Is it still relevant?

Just wondering if this site is still up & running or has it all fizzled out because Howard won the '04 election? I am a concerned citizen who normally confines the subject of politics to around the dining table within the safety of my home. BUT... is anyone else out there aware of what seems to be happening to our country. To be quite frank - I am very scared!
Under the paternalistic guise of "concern" for Australia and our freedoms, the Howard government seems to be causing us to lose our freedoms at an alarming rate, and the Australia I knew 20 years ago is fading into oblivion.
Can we the people stir something up to halt what's happening to this great country, and not just all sit by and watch the baby die?
Anon 30.11.05

Submitted by Anonymous on Wed, 30/11/2005 - 7:08pm

The unions and other average people tried it on IR and it was routinely dismissed, I'd imagine if others did the same, it would also be done.

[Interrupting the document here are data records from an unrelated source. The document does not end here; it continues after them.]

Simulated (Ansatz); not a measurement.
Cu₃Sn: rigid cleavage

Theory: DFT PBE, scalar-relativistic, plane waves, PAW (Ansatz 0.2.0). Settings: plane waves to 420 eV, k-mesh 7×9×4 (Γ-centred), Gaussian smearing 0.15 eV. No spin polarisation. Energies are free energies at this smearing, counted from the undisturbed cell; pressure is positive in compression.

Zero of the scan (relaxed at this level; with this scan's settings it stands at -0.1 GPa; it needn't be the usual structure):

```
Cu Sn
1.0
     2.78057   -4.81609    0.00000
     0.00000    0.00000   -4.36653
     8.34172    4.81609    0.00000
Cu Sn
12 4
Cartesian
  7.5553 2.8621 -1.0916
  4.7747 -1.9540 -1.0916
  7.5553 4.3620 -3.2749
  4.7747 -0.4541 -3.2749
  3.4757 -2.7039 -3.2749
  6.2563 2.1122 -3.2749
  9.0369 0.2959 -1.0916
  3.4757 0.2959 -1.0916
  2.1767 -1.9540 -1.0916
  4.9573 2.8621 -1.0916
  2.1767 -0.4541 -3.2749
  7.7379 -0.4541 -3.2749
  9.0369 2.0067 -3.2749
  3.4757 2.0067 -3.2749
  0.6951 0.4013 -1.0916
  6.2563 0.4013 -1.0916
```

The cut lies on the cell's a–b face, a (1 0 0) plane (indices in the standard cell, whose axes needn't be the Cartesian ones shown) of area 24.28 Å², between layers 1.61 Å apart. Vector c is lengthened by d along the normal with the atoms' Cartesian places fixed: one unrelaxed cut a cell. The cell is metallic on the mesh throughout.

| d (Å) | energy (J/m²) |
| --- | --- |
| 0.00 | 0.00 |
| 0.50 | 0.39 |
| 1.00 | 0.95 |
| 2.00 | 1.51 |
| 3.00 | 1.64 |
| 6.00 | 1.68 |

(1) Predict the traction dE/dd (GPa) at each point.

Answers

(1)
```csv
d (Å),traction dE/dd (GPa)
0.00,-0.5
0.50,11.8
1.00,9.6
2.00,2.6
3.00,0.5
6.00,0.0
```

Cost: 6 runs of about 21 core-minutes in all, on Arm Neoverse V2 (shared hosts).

Politics is a no-win situation for the people.

Troy Rollo's picture

Actually, traffic to this web site is actually higher now than it was during the 2004 election.

While it may sometimes be necessary to change our approach to fixing the problems we see, giving up is never the right answer. We have all heard Edmund Burke's quote "All that is needed for evil to triumph is for good men to do nothing." If those who seek to protect freedom give up, then those who would take it from us will win.

The greatest challenge these days is to get people involved, largely because people feel powerless, especially in the face of ongoing losses in the battle of ideas to opponents who deal in stirring up emotions rather than anything approximating reasoned argument. When you go through the opinion section of the newspapers, you find that the right wing commentators - with only one exception I am aware of - prefer bullying, ridicule and appeals to emotion over logically supporting their case. The right does not have the exclusive franchise on the use of these baseless techniques, with some of the left wing commentators adopting similar tactics, but the right does seem to use this approach almost exclusively - a tactic that in my view implicitly admits that their positions cannot realistically be supported by reason.

Jeremy Goff, founder of the Bennelong Institute, has recently been complaining that people do not seem to care what happens. I disagree - I think people do care, they just believe they have no way of changing the outcome, and if they see no prospect of success, then they see participation as futile and hence a waste of their time. This is not helped by Mark Latham's claim in his diaries that participation is futile.

I have a personal motto that goes like this: "The surest way to fail is not to try." When I get discouraged, I return to the motto because I find a basic truth in it, and I am not the only person to come up with it. Even though the odds may be against success, as long as you are making the attempt you have a much better chance of getting results than if you make no attempt at all.

Mark Latham says not to join political parties, however political parties have resources - money and volunteers - that can overwhelm isolated individuals. The biggest battle an independent candidate faces is getting word to the voters. It is better for good people to join dominant parties. If all the true liberals who were not already members of a party were to join the Liberal Party, then the influence of the extreme right - those who want to impose their authoritarian social agenda on the rest of us - would be so diluted that it would be of no consequence whatsoever. Conversely, if true liberals avoid the Liberal Party, then by doing so they help give power to the extreme right, placing the vast resources of the Party in their hands.

There are other things that good people can do, such as participating in non-partisan organisations like the Bennelong Institute and discussing political ideas publicly. But the worst thing of all is to do nothing.

political parties by today's standards are mindless ideologues

If the politicians could actually behave ethically there'd be less cynicism.

I'd join a political party but no matter which one I joined, I'd have to try and change their view points on key subjects and when I attempt to do so, I would be shouted down by longstanding members

Political parties are power for power's sake. Except maybe the Democrats but we're talking about the major parties. The one's that matter, after all look at what they did to One Nation.

That is why individuals or independents are the way of the future, they're not bound to rigid ideologies and are not mindless lap dogs, so Latham is correct in his cynicism

and it can also be seen in Howards arrogant use of the guillotine.

The constant use of the guillotine now howard is not being paraded in public enough though for the people to label him with Keating's arrogance and Howard is still being polite to the electorate at large.